Christopher Polhem anticipating the Industrial Revolution

Christopher Polhem (1661 – 1751)

Christopher Polhem (1661 – 1751), portrait by Johan Henrik Scheffel, 1741

On December 18, 1661, Swedish scientist, inventor, and industrialist Christopher Polhem was born. He made significant contributions to the economic and industrial development of Sweden, particularly mining. He notable introduced a division of labour among manufacturing tasks, centuries before the production line methods pioneered by Henry Ford.

Christopher Polhem – Early Years

Christopher Polhem was the son of Christina Eriksdotter Schening from Vadstena, Sweden, and Wulf Christopher Polhammar, a German merchant who immigrated to Visby. As a seven year old, Polhammar was orphaned. The mother soon remarried with Jöran Silcker. Polhammar was put in Visby school when the family could not afford to pay private tuition and as early as 1671 he was forced to cancel his studies. Christopher Polhammar then had to move to an uncle Hans Adam Polhammar in Stockholm. When his uncle also died in 1673, he was taken care of by Mattias Biörenklous widow Margareta Wallenstedt and came to work as a printer and joined her farms Vansta manor in Ösmo and Kungshamn farm.

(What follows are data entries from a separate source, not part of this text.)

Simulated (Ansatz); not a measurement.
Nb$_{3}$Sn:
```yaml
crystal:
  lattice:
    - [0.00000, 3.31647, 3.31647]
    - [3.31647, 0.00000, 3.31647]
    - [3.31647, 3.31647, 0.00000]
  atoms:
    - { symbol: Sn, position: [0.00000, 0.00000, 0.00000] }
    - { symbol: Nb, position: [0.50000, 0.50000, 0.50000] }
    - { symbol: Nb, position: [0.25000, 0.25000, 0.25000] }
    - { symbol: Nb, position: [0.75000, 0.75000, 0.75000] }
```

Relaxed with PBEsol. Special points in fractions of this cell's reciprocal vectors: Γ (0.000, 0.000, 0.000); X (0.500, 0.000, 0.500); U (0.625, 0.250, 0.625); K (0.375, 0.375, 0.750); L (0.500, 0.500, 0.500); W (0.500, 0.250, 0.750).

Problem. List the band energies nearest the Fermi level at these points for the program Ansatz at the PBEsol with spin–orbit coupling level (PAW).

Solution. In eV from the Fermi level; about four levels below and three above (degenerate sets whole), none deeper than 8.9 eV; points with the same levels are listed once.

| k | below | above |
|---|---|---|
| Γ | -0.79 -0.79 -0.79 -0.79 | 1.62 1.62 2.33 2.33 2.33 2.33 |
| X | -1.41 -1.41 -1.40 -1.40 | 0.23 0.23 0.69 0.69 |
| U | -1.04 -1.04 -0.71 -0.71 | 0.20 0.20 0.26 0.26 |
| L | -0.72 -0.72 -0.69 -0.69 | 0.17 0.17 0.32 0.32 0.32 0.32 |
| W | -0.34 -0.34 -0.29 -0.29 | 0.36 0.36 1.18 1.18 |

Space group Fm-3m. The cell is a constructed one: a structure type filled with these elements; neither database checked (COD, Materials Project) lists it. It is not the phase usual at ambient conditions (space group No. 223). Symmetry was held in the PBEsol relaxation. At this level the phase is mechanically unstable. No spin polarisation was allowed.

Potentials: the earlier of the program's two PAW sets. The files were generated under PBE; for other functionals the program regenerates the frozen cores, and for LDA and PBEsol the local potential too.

At the age of sixteen, Polhammar acquired a workshop at Vansta, where he began to perform various mechanical works. From the priests in the district he received help with Latin teaching in exchange for help with repairs and constructions of clockwork. In 1685 he left Margareta Wallenstedt’s service and instead took up employment at Fållnäs in the Sorunda parish. There, he soon became a supervisor at a farm in Södermanland due to his excellent skills in mathematics. His job led him to become enthusiastic about technology and engineering and he set up a workshop making tools and clocks. Polhem’s academic career started around 1687, when he enrolled at the Uppsala University. As an entrance examination, it is said that Polhem managed to repair two astronomical clocks. Here he studied physics, mathematics and mechanics, and possibly even the humanities. Soon, the young engineer increased his reputation rapidly and became known across the country. [1]

Successes in Mining

In the 1690s, Polhem constructed a model to improve the used technologies for extracting ore from mines and was commissioned by Charles XII of Sweden to build the machine, which was able to transport ore from mines in barrels, conveyed them to the smelting house where the barrels were emptied and then returned to the mine for a new load. The whole process went by automatically and only required manual interaction when the ore was loaded into the barrels. The power for this novel machine was taken from a water wheel. The Great Pit winder as it was later called, was installed in 1694. Polhem became Director of Mine Engineering and Art Master of the Falu mine where he supervised the extraction of ore from the mine and the used machines. [1,2]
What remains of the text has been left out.